“Are your team members partners or opponents?”

Great leaders find a way for everyone to win as long as everyone stays in the game with the passion to create a win for the team. Poor leaders settle for a compromise or they will take their “marbles” and go home. In a compromise there are no winners, everyone loses something.

Compromise is a tool for managers, politicians and weak leaders. When you use the win-win approach to conflict, you change the culture of adversity and defensiveness to one of a cooperative spirit and team effort.

One person consistently applying a joint problem-solving approach can make a significant difference to any conflict. If you are a core leader you must be that person. You must convince yourself that redirecting the course and tone of the conflict is worth the effort. If not, don’t expect it from the team.

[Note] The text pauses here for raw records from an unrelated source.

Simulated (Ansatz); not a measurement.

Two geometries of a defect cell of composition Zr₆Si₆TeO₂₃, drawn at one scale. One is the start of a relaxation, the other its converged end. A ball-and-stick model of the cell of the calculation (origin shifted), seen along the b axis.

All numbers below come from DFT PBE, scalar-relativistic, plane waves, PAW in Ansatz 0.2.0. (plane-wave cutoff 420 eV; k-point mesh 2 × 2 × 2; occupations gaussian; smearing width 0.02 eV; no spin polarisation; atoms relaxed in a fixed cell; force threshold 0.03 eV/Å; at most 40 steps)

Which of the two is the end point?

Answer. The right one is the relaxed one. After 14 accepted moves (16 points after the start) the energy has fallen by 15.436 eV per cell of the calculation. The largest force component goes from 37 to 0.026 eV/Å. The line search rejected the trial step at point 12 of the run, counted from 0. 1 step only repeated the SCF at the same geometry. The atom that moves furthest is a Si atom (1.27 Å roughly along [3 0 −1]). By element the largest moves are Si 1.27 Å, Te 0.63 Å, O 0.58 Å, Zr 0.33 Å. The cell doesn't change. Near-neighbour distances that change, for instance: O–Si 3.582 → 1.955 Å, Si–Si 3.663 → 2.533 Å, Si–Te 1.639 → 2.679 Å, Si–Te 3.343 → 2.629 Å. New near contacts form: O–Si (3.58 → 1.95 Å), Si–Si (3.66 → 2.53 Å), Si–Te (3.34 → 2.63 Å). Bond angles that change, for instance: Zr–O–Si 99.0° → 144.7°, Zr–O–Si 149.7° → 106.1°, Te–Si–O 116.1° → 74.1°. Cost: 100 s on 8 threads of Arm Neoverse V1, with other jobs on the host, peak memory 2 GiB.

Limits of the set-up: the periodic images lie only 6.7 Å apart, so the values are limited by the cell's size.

Until you pay attention you are usually unaware of the way you argue your own ideas. You often find yourself with a knee-jerk reaction in difficult situations based on your long established habits combined with the mood of the moment.

When challenged, only the mature refrain from separating and disconnecting from those causing them pain and difficulty. Too many times it becomes a “you against me” and a sense that I must win at any cost. At that moment you have stopped listening with heart and now you are only listening with your head.

Often it’s no longer what’s best for the team, but my way is the only solution. The most important decision at this point is changing the conversation from looking at solutions back to what are the underlying emotional needs of all the team members, especially those who are struggling.

Addressing each person’s needs rather than a single option, means building a solution that acknowledges and values those needs, not denying others’ and justifying your own.

Great leaders ask questions like: “Why does that seem like the best solution to you?” “What’s your real need here?” “What are the team’s best interests in this situation?” “What values are important to you here?” “What’s the outcome that you want to see?”

The answers to these questions significantly alter the conversation and determine at the end of the day if you have a partner or an opponent!